A senior judge has said that he has “no doubt” that a substantial number of vulnerable children are still suffering from a failure of co-ordination between the housing and children’s services departments within a number of English local authorities.

Lord Justice Wilson, who was recently appointed to the Supreme Court, said local authorities should take urgent steps to remedy any such failure.

The judge made his comments in the Court of Appeal case of TG, R (on the application of) v London Borough of Lambeth [2011] EWCA Civ 526. The case involved a claim against Lambeth for judicial review of its decision that the appellant (TG) was not a “former relevant child” within the meaning of s.23C(1) of the Children Act 1989 and so the council did not owe him the duties set out in that section, such as to give him access to a pathway plan and provide him with a personal adviser.

TG had moved when he was six from the care of his father in Jamaica to that of his mother in Lambeth. In 2004, at the age of 15, he began to get in trouble with the police. He also came to the attention of Lambeth's Youth Offending Services (YOS). Between March 2005 and January 2007, TG came into contact with eight different social workers within the YOS.

In January 2006, the appellant told the social worker he had most dealings with that he intended to approach the Homeless Persons Unit in Lambeth’s housing department for the provision of independent accommodation as relations with his mother had deteriorated.

The social worker wrote a homelessness and social vulnerability report for TG to take to the unit. She expressly concluded in the report that the appellant was a “child in need”, but she did not refer him to the council’s children’s services department.

Lambeth provided TG with accommodation for a seven-month period between March and October 2006, when he was aged 16 and 17. The accommodation was ostensibly provided by the council as a local housing authority pursuant to its interim duty under s.188 of the Housing Act 1996. Like the YOS, the housing department also did not refer TG to the children’s services department.

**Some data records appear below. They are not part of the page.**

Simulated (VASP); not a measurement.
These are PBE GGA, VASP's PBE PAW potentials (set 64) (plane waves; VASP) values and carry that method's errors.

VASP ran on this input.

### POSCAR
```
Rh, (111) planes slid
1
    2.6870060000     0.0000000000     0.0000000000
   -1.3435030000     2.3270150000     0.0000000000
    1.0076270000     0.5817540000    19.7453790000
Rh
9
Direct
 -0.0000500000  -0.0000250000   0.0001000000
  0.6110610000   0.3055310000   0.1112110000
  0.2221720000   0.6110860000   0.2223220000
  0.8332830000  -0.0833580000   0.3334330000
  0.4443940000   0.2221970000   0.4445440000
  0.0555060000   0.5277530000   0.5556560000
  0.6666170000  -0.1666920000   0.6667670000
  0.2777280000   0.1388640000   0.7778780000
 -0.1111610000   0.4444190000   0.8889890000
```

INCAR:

The council conceded that “in all probability” the accommodation should have been provided by it as a children’s services authority under s.20 of the 1989 Act. The appeal turned on whether the law treated or deemed the accommodation to have been provided under s.20 for the purpose of determining whether Lambeth “looked after” him within the meaning of s.22.

In the Court of Appeal, Lord Justice Wilson said Lambeth had failed to follow relevant guidance issued by the Department of Health, the Home Office and the Department of Education.

He added that “notwithstanding the absence of clear links between Lambeth’s YOS and its children’s services department”, he was driven to conclude that the principal social worker had been at fault. She was a qualified social worker who had experience of work with children and young people, the judge said.

The trial judge, McCombe J, had concluded that the duty was not triggered until the child came to the attention of the division of the local authority responsible for those functions in the ordinary course, and that this had not happened. “The peripheral attention of a duly qualified official of a different team will not do,” McCombe J said, rejecting the claim for judicial review.

Overturning this ruling, Lord Justice Wilson said: “We are surveying an entitlement on the part of the appellant to a package of benefits which, had Lambeth lawfully conducted itself in accordance with guidance, should have arisen. But has it arisen?”

The Court of Appeal judge said the principal social worker “was not merely a qualified social worker with experience of social work in relation to children: her membership of the YOS reflected a statutory requirement that at least one of its members should have such experience”.

The judge added that in the YOS the principal social worker represented the “eyes and ears” of the children and families division.

“With respect, I disagree with the judge that the appellant has to show that the children and families division acted ‘in the ordinary course’,” Lord Justice Wilson said. “My view is that the actions of the [social worker] are properly to be imputed to the division.”

He therefore allowed TG’s appeal, quashed Lambeth’s decision and declared that TG had the status of a “former relevant child” from his 18th birthday.

“Whether the declaration has any relevance for the future, now that the appellant has attained the age of 21, is a matter upon which I hope that the parties can agree or into which they can at least devise an agreed programme of enquiry,” the judge said.

In relation to the past, however, Lord Justice Wilson concluded that article 8 of the European Convention on Human Rights (the right to respect for private family life) had not been breached and TG was not entitled to proceed with his claim for damages.

Lord Justice Wilson said that his account of the facts revealed “a serious absence of co-ordination in relation to the appellant’s case within Lambeth, including between its housing department and its children’s services department”.

The Court of Appeal judge added that submissions made by counsel for Shelter’s Children’s Legal Services, which intervened in the case, had persuaded him that such absence of co-ordination was “positively unlawful”.

The judge cited research carried out by Shelter into the existence of procedures for co-ordination between departments at the 144 remaining local authorities with responsibilities in this area. Two-thirds failed to respond to the charity’s enquiry, which the judge said “raises concern”.

According to Shelter, the responses from those that took part revealed a mixed picture of compliance and non-compliance.